I have to tell you a little bit about the past first. When I met DH he was living at home but him and his parents were not on good terms. His dad travels for work and is almost never here. He lived in a different city than me but it is only about 45 mins away. We got engaged and he moved here to my city. Then him and his parents became on good terms again. We spent holidays together and even went down there all the time just to go and be with them. Then I got pregnant and things were even better. They were so excited because it was their first grandchild. We got married and they came to the wedding. Then we had DD and his mom and sister were both in the room when I had her. It's been about a year and a half now since we got married and his 16 year sister is pregnant and his parents never call unless they want something or they are 'in town' doing something and want to stop by. DH always has to call them to talk. Well the weekend before Thanksgiving came and they were in town running errands and wanted to stop by. They stayed for maybe 30 minutes. When Thanksgiving week came I kept asking DH have you asked your parents when we're having Thanksgiving with them because I knew his dad came home and I thought he would want to see his granddaughter. His reply "no". So I let it go. Thanksgiving day came and we had no plans. DH's brother called and asked if we were coming down for Thanksgiving and DH says "no we weren't invited". The next day we went to my Aunts house to have Thanksgiving with my family and DH's dad calls and asks him if he wants to go hunting with him the next day. This just pissed me off. But DH decided to go. I just don't understand how that day after Thanksgiving his is going to call and want to go hunting with DH but yet he doesn't want to see his granddaughter. He left the following Monday to go back to work out of town. On the other hand, my mom watches DD everyday and his mom doesn't work so she could come see her whenever she wants to but she only done it once and when she did she took her to the mall. I don't even want to know how Christmas is going to go. But does this make me a bad DIL? I mean I don't know how to fix this problem when they act like they don't care.

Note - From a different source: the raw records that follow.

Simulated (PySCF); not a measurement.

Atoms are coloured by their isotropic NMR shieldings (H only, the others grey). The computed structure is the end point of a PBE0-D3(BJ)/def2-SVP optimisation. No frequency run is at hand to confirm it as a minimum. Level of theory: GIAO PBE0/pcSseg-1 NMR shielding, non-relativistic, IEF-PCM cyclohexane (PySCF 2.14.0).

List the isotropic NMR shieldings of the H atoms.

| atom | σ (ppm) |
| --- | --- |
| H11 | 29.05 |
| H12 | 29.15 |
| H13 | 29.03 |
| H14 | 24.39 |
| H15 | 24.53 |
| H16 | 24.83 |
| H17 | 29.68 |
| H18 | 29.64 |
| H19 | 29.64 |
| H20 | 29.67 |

No you're not keeping the baby from them, they are choosing not to spend time with their grand child.
honestly if I know my parents are doing a dinner for thanksgiving I don't need an invitation. I would just show up. Do you ever just go over there and visit instead of waiting for them to come to you?
I have virtually the same problem with my husbands family! I wish I could help but I feel just as lost as you do.
They constantly promise they are going to come around more and never do, and when they do manage its a 10-20 minutes stay. Dd likes everyone she meets including strangers... But for whatever reason she cries everytime they come around.
ya its messed up a little, maybe they automatically assumed you were going to come. At least they see you when they go in town. mine doesnt. I wouldnt be too upset about it. have your husband talk to them if it bothers you. You didnt do anything wrong so you are not a bad dil.
I Dont see how it would make you a bad dil but I do know with my family and my husbands we have to call them and go see them. Its just the way it is. I call them and ask what we are doing for holidays. If I sat around and waited there would be no invitations or relationship. Its just how it is.